Through science and nature, we ignite wonder and empower dreams.
Science World at TELUS World of Science
1111 Quebec Street
Canada 111 111
Charitable business number: 11111 1111 111111
Splash consists of a water tower, a multi-sectional water table, and a large slate wall for “painting” with water.
The water table has all sorts of activities for kids to discover. They can play with buckets, funnels and other materials, build Duplo structures, create pathways with dams and partitions, and experiment with a very cool water bell and water vortex. At the end of the table are movable water jets which children use to hit and fill targets. On the wall beside the tower is a large slate wall where children can ‘paint’ with water.
When your child is playing in the SPLASH area….
As they play with the water jets, children can fill buckets and other targets with a stream of water. They can learn that filling the bucket with water causes it to tip over, and that water has mass and can make objects move.

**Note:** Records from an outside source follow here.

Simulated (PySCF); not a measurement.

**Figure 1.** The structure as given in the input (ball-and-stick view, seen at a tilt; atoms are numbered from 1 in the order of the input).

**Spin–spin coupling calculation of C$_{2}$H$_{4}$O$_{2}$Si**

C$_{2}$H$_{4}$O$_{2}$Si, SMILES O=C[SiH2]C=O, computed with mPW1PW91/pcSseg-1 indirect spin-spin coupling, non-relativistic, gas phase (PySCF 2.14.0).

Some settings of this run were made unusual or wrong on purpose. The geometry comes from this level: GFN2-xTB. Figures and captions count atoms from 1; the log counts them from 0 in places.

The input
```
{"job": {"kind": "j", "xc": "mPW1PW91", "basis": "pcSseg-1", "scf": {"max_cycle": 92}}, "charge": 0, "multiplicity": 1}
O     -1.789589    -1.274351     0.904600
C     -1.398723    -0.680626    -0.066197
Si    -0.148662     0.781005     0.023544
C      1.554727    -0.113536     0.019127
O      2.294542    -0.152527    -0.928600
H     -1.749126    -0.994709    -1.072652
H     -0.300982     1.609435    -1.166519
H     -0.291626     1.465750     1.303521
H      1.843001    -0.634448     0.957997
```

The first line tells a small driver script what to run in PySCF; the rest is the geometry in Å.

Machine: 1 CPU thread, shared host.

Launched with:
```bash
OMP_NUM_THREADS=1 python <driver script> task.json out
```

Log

At the water table, children can use partitions and other building materials to create water channels. Children can explore how different partition arrangements change the direction of moving water, and which arrangements make water move fastest. Children can use DUPLO blocks to create islands, weirs, dams and other structures in the water table. They can learn that water will move around obstacles, change shape to move through narrow openings, and fill in spaces.
At the Slate Wall, children create drawings and images as they paint with water. They can learn that water makes the slate a darker colour, and that the water eventually evaporates, causing their drawings to disappear.
What does the research say?
If the quantity of water in a container is known and the water is poured from one container to another, children as young as 5 are able to understand that differently shaped containers hold the same volume of water. This is called “conservation” of volume.
The more emphasis made to children on the concept of density (how heavy something is for its size), the more easily children are able to predict what will float or sink in water.
Drawing pictures of objects, people, and events requires children to mentally represent the object they wish to draw: they must have a “dual representation” of the picture they’re creating and the object the picture represents.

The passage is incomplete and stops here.